Special issue on Wikidata construction,evaluation and applications

Abstract

Wikidata (Communications of the ACM57 (2014) 78–85), the open knowledge graph maintained by the Wikimedia Foundation, continues to expand its role as a central hub of structured data for Wikipedia and its sister projects, as well as an increasingly vital resource for academic research and industrial applications. Its collaborative nature, blending human and machine contributions, creates unique opportunities and challenges at the intersection of knowledge representation, data management, and socio-technical systems. The growing academic interest in Wikidata has been exemplified by initiatives like the annual Wikidata Workshop at the International Semantic Web Conference (ISWC) (Proceedings of the 4th Wikidata Workshop (2024) CEUR Workshop Proceedings; Proceedings of the 3rd Wikidata Workshop (2023) CEUR Workshop Proceedings). These efforts have fostered a vibrant research community investigating both the technical aspects of Wikidata and its socio-technical ecosystem. Building on this momentum, this special issue of the Semantic Web Journal brings together cutting-edge research to explore the opportunities and challenges posed by this collaborative knowledge graph.

1. Preface

Wikidata [3], the open knowledge graph maintained by the Wikimedia Foundation, continues to expand its role as a central hub of structured data for Wikipedia and its sister projects, as well as an increasingly vital resource for academic research and industrial applications. Its collaborative nature, blending human and machine contributions, creates unique opportunities and challenges at the intersection of knowledge representation, data management, and socio-technical systems.

The growing academic interest in Wikidata has been exemplified by initiatives like the annual Wikidata Workshop at the International Semantic Web Conference (ISWC) [1,2]. These efforts have fostered a vibrant research community investigating both the technical aspects of Wikidata and its socio-technical ecosystem. Building on this momentum, this special issue of the Semantic Web Journal brings together cutting-edge research to explore the opportunities and challenges posed by this collaborative knowledge graph.

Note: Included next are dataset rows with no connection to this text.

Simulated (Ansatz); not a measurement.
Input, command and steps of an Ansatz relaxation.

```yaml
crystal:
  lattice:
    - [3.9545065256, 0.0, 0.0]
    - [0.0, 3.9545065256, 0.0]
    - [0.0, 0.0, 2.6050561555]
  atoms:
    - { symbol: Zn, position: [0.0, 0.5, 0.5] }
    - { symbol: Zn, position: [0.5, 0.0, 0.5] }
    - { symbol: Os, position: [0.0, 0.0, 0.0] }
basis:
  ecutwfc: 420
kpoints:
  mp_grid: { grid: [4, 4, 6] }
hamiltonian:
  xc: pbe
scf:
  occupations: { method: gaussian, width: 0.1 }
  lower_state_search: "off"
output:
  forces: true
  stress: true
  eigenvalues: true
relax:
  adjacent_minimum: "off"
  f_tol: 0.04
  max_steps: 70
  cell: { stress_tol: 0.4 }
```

The articles in this issue address a range of critical themes. Some contributions focus on data quality and validation, offering frameworks and tools for assessing referencing practices and formalizing property constraints. These studies emphasize the importance of reliable data for both the immediate Wikidata community and its broader ecosystem of users. Other articles delve into the structure and representation of knowledge within Wikidata, uncovering patterns and inconsistencies in its ontologies and taxonomies that reflect the complexities of a community-driven knowledge graph.

Beyond these foundational topics, several contributions demonstrate the innovative applications made possible by Wikidata. For instance, researchers explore how it can support cultural heritage storytelling, enhance the representation of scientific knowledge, and enable natural language generation through its lexemes and items. At the same time, the issue highlights the importance of trust and provenance, showcasing methodologies for verifying data against textual sources and examining the factors that influence user confidence in Wikidata’s content.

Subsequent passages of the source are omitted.